The question is how healthy or sustainable that solution is. Abu Abed's relations with the Iraqi Army are noticeably cooler than with the Americans, and he worries about what will happen when they leave. "If the U.S. Army doesn't stay with us, we can't do anything," he says. The success in Ameriyah owes something to the fact that it's almost entirely Sunni now. Most Shiite neighborhoods, on the other hand, are still controlled by groups like the Mahdi Army, whose ceasefire has contributed greatly to the drop in attacks on U.S. troops but who are still feared by Baghdad's Sunnis.

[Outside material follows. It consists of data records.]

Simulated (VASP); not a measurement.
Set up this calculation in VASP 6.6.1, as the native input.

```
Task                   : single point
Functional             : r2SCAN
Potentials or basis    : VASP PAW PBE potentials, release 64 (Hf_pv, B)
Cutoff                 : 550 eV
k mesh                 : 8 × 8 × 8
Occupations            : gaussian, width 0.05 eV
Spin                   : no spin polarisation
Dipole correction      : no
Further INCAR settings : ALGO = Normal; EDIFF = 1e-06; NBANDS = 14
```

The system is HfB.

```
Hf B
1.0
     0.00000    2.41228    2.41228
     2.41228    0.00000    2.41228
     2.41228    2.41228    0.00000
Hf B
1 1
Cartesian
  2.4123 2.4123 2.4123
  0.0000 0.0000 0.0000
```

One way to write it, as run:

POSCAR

The plan is not to create warlords in hundreds of little fiefdoms, but to gradually enlist the volunteers in Iraqi police and Army units, to be stationed at first in their own areas. U.S. commanders complain, though, that the Iraqi government has been deliberately dragging its feet on processing the volunteers. Sunni neighborhoods like Ameriyah have also been last in line to get municipal services—a few hours of electricity a day, and trash pickups so infrequent the place looks more like a slum than the bullet-riddled upper-middle-class area it actually is. When the locals were in open rebellion, that neglect may have been understandable. Now it's not, says Humadi, a senior adviser to Shiite vice president Adel Abdul Mahdi: "The Americans have done their part. But the Iraqis have not." (Last week the Iraqi government announced a new $900 million capital budget for Baghdad, double this year's.)
The most important repairs—to Baghdad's psyche—may be out of anyone's control. "The greatest obstacle [to reconciliation] is what the social fabric was subjected to," Tareq al-Hashemi, the Sunni vice president, said last week. For the first time in years, Baghdad's citizens now feel reasonably safe in their own neighborhoods. But they remain fearful of moving between them, across the capital's myriad sectarian borders, some invisible, others marked by high concrete. There continues to be a handful of sectarian killings daily in the city, most attributed to rogue Shiite militias ignoring the ceasefire, but each one leaving a family with a potential vendetta. Patching up Baghdad's social fabric may prove a lot harder than defeating Al Qaeda. And, yes, it could still get worse again. A pessimist is also an optimist who has too often been proved wrong.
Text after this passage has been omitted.